JACKSON — The Mississippi Supreme Court has ordered a new evidentiary hearing for Kristi Fulgham, who challenged her conviction of passing a cell phone and charger to another inmate in the Oktibbeha County jail.
The Supreme Court said Friday that the trial judge should determine whether Fulgham knew the items were “prohibited electronic devices” under jail rules.
Fulgham’s appeal stated that the Mississippi Code 47-5-193 — the statute under which Fulgham was charged in the cell phone passing incident — was vague in its wording and has since been twice amended to specifically mention the terms “cell phone” and “charger,” according to the Supreme Court ruling.
The vague nature of the statute makes it unconstitutional, making it impossible for her to
know whether they were unauthorized, she argued.
She also argued that her trial counsel was ineffective for failing to advise her of the statute’s vagueness.
The evidentiary hearing ordered by the Supreme Court will determine the following:
• Whether Fulgham “had notice” that a cell phone and charger constituted an electronic device.
• Whether Fulgham “had notice” that they were unauthorized.
• Whether law enforcement officers had definite standards to avoid arbitrary enforcement.

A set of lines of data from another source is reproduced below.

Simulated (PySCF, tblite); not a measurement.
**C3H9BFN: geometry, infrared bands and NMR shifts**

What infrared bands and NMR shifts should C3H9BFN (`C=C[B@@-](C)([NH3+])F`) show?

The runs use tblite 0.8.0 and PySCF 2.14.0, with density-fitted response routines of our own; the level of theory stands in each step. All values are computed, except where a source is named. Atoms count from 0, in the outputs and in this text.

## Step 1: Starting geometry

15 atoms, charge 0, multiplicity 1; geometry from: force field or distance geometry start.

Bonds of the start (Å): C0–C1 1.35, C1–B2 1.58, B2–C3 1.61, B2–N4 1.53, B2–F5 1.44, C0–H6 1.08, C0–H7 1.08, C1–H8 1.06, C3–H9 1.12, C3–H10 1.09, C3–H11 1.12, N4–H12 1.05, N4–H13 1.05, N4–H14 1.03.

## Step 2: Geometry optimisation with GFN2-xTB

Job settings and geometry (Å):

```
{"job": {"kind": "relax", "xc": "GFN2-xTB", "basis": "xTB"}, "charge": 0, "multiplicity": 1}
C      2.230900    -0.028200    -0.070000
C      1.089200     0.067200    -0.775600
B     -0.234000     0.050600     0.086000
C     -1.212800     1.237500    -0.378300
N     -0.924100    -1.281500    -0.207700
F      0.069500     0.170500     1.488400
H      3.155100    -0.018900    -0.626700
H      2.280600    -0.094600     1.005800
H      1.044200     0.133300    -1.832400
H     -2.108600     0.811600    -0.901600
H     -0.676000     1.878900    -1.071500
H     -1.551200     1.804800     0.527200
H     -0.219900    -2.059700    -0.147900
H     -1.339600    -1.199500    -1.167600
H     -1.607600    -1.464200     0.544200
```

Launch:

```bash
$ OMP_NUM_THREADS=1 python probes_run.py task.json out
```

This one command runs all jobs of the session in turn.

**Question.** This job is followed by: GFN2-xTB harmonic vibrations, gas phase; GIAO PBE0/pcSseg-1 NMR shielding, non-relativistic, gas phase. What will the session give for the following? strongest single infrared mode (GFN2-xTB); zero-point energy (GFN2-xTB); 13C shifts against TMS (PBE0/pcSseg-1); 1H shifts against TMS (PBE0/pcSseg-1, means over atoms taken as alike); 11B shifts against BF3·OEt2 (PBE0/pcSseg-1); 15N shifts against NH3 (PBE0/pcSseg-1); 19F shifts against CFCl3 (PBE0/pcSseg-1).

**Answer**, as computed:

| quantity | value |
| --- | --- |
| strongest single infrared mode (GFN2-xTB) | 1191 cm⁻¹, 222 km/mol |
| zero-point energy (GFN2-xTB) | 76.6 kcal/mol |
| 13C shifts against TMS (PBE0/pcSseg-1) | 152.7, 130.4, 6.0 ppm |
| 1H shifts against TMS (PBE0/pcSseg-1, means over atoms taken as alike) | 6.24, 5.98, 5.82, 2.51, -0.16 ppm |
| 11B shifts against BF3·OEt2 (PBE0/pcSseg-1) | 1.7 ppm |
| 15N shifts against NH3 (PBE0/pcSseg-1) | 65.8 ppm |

The outcome of the hearing could determine whether the statute is unconstitutional as applied to Fulgham and whether relief — a new trial on the charge — should be granted.
In January 2006, Fulgham pleaded guilty to charges that included a 2004 attempt to escape from the Oktibbeha jail and furnishing a cell phone and charger to inmates. She was serving an eight-year sentence.
The Supreme Court last week threw out Fulgham’s death sentence in the 2003 slaying of her husband.
The court ordered a new sentencing hearing.